The album Million Birds marks Six Mile Grove’s 20th year together as a band. It’s also the act’s seventh album to date, and it’s a fine one. It’s a release that asks the question, ‘Why aren’t these guys better known?’
Front man Brandon Sampson has a voice a little like Radney Foster’s. This Lyle, MN band’s songs are usually taken at a slower, more deliberate pace. It’s as though these rhythms are suggesting that meaningful conversations take time. Same goes with music. They’re in no hurry to spit out their thoughts, haphazardly, like a young punk band.
They’ve been around the block a few times already and know a thing or two about the art of musical conversation. “Shame on Us,” for instance – especially with its subtle steel guitar – rolls with a warming country groove. “Not My Fault” picks up the pace for a song about the way friends react when bad things happen to good people. Even though these friends attempt to reassure him that what’s happened to him isn’t his fault, such reassurances simply don’t make him feel much better – at least not in the short term.
It’s easy to love how smartly this band makes its points. For example, “Money Doesn’t Matter” is built upon a series of rhetorical questions. This is intelligent music. Not because the group uses a bunch of big words. They don’t need to. Instead, there is an emotional intelligence running through these songs that reveal how they’ve thought out these lyrics before putting pen to paper and words to music.
A song called “Damned If I Do” is one of the album’s quietest moments. Arranged over a finger-picked guitar part, and colored with sweet steel guitar, it finds Sampson singing reflectively about a past relationship.
The album closes with “Goodbye to the Loneliness,” which is one of the album’s few upbeat songs. It’s structured around a slightly boogieing instrumental bed. It’s a little like BTO’s “Takin’ Care of Business,” in fact.
The album’s title track is a love song. It begins, strangely enough, by talking about life in outer space, like the stories Sampson heard as a young boy. He’s thinking about these stories because he’s longing for a place to hide away with his girl.

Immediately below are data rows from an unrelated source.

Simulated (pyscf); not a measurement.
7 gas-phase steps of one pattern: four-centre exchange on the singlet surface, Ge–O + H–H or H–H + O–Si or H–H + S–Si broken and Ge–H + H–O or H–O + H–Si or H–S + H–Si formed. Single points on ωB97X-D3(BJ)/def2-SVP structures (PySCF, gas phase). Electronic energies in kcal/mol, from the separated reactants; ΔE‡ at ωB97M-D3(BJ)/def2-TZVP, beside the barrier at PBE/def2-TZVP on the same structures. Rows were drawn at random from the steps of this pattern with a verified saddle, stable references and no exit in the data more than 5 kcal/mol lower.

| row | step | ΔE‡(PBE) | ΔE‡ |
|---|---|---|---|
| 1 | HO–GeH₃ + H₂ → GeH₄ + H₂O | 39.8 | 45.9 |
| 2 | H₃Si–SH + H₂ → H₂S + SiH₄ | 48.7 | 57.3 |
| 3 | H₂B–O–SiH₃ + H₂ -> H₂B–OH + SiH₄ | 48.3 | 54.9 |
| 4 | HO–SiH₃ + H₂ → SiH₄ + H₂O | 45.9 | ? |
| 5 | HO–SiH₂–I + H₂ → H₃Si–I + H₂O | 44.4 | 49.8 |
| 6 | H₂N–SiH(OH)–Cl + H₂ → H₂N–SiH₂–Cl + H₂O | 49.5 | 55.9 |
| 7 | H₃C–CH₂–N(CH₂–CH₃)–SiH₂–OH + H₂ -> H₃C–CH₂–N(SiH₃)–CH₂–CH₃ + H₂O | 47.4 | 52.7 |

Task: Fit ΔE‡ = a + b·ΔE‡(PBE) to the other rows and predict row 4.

Six Mile Grove’s music is distinctly country, although those that only listen to mainstream country radio likely won’t recognize it as such. This is because the group only uses elements featured in traditional country songs. You won’t hear any of those annoying finger-snap beats, nor will you hear loud, pounding percussion and hard rock guitars. These players don’t need these annoying over-doing-it elements to gain attention for their songs. Instead, these brainy and heartfelt songs apply a whole lot more subtlety to their arrangements.
You just don’t hear the sort of honesty expressed with the song “Shame On Us” on the radio any more. On it, Sampson sings of trying like hell to hold on. It’s refreshing to find someone unwilling to mince words. He’s telling it exactly how it is, and such confessional writing is startling in is vulnerability.
Maybe you’re tired of today’s overly shallow music. If so, Million Birds is for you.